This box explored the implications of the new 2010 European System of Accounts (ESA10) on our public finances forecast, ahead of its incorporation in our December 2014 EFO. Annex B of our March 2014 EFO explained these changes in more detail.

Public finances data are subject to regular classification and methodological changes. But the most recent changes have been broader than usual in scope, with the ONS now having taken on board the conclusions of its review of the statistics and the implications of the new 2010 European System of Accounts (ESA10). It is important to stress that these are changes to the way the public sector’s finances are measured, not changes to the underlying activities being measured. Our forthcoming December 2014 EFO will present forecasts on the new basis.

The headline measure of the deficit is now ‘public sector net borrowing excluding public sector banks’ – which removes the effect of the public sector banks from overall borrowing – rather than ‘public sector net borrowing excluding financial interventions’ – which also excluded the effects of other unusual operations deemed to result from the financial crisis, such as the Special Liquidity Scheme, but not the cash transfers to the Exchequer from the Asset Purchase Facility (APF) related to quantitative easing. These transfers cancel out in the new headline measure, as does the stream of gilt coupon payments the Exchequer makes on the gilts held by the APF.

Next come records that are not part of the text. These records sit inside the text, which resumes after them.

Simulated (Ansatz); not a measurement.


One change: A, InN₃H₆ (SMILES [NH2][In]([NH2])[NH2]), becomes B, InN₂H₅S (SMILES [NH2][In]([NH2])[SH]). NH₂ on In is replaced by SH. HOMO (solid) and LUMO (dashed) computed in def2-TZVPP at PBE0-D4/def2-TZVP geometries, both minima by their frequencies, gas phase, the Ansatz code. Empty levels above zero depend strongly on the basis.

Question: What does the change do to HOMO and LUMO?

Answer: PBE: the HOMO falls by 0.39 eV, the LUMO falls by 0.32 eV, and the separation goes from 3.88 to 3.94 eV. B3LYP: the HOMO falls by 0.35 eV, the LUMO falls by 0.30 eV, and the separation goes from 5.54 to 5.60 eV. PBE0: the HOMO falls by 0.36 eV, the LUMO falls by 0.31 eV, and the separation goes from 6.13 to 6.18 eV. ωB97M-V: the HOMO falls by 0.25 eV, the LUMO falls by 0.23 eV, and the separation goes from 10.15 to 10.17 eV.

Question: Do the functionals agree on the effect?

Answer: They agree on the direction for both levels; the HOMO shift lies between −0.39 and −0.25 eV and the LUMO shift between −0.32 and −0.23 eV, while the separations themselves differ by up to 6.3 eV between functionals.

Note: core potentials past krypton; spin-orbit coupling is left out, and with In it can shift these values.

The main changes following the alignment with ESA10 have been in the following areas:

  • Network Rail: has been classified into the public sector, with its liabilities now adding to public sector net debt and PSNB;
  • Royal Mail Pension Plan: the value of its future pension liability now increases PSNB in 2012-13. The assets were previously recognised upfront and the payments over time. Imputed revenues are now being added to offset the annual pension payments;
  • spectrum auction proceeds: proceeds from the sale of 3G and 4G licences are now spread over the licence period, rather than reducing PSNB upfront;
  • local government pension schemes: the underfunding of these schemes is now being added as imputed spending;
  • research and development and most single use military expenditure: are now treated as capital rather than current spending. As capital assets, they will also attract depreciation. PSNB is unaffected, but the current budget deficit will generally be slightly lower;
  • tax write-offs: council tax and business rate write-offs are now netted off receipts, rather than being treated as capital spending; and
  • VAT-based contributions to the EU and tax credits: VAT contributions and (from next year) tax credits that are currently scored as negative tax will both be treated as spending, rather than being netted off tax, with no effect on measures of the deficit.

Of the ESA10-related changes, only the Network Rail reclassification affects public sector net debt. Net debt has also been raised due to the widening of the ex-measures boundary and the decision to treat bank shares bought by the government as illiquid rather than liquid assets (so that they no longer reduce net debt).